Find an explicit formula for \( f^{-1} \), Use this formula to graph \( f^{-1}, f \), and the line \( y=x \) on the same screen. To check your work, see whether the graphs of \( f \) and \( f-1 \) are reflections about the line. \[ f(x)=\sqrt{5 x+2} \] \( f^{-1}(x)=\square \)

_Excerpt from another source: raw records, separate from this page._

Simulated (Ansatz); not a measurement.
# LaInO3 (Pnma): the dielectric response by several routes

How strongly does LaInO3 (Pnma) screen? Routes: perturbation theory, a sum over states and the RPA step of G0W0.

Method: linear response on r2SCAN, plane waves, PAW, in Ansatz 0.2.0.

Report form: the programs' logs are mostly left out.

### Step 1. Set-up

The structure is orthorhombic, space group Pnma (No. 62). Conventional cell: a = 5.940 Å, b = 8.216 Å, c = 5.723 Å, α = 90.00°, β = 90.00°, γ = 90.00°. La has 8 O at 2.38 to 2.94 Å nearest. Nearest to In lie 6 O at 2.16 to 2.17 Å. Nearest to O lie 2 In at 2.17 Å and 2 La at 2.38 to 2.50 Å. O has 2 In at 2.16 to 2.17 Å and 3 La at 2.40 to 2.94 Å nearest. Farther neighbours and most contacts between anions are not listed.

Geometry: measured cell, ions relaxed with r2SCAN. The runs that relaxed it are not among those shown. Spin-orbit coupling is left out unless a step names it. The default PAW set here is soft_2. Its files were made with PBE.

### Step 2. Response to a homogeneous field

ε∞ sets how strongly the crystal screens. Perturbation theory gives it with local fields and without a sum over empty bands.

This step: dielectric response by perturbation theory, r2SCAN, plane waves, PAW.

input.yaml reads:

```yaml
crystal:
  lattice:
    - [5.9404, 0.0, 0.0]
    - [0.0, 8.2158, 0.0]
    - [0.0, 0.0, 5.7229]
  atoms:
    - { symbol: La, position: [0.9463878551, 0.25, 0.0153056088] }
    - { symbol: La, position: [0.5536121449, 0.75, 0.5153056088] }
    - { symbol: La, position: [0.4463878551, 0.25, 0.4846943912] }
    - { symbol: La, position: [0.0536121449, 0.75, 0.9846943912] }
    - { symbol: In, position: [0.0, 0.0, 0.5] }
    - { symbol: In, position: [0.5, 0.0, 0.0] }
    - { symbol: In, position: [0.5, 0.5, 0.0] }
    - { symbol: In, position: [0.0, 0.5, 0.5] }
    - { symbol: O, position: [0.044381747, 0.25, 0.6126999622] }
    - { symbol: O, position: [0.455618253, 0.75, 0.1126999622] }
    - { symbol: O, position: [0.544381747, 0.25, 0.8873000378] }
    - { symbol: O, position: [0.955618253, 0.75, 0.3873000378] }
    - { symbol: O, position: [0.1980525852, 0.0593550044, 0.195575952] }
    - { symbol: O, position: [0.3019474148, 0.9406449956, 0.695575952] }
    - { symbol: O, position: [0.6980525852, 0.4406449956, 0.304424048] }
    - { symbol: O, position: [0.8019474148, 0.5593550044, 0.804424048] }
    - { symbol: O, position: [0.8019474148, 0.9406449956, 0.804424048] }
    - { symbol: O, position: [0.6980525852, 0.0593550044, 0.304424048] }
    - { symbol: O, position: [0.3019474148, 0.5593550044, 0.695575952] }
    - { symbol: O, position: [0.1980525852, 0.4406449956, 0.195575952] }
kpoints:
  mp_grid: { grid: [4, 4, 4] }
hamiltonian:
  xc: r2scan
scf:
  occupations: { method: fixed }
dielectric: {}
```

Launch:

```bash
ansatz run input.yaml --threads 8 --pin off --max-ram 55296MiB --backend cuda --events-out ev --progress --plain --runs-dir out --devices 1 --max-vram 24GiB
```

To find the inverse of the function \( f(x) = \sqrt{5x + 2} \), we start by replacing \( f(x) \) with \( y \): \[ y = \sqrt{5x + 2} \] Next, we swap \( x \) and \( y \): \[ x = \sqrt{5y + 2} \] Now, we square both sides to eliminate the square root: \[ x^2 = 5y + 2 \] Solving for \( y \) gives us: \[ 5y = x^2 - 2 \quad \Rightarrow \quad y = \frac{x^2 - 2}{5} \] Thus, the explicit formula for the inverse function is: \[ f^{-1}(x) = \frac{x^2 - 2}{5} \] Now you can graph \( f(x) \), \( f^{-1}(x) \), and the line \( y = x \) on the same coordinate plane. The graphs of \( f \) and \( f^{-1} \) should indeed reflect over the line \( y = x \), confirming that you've properly found the inverse. Remember, when graphing, \( f(x) \) will lie above the line \( y = x \) for \( x \geq -\frac{2}{5} \), while \( f^{-1}(x) \) will be below it for \( y \) values generated from \( f(x) \).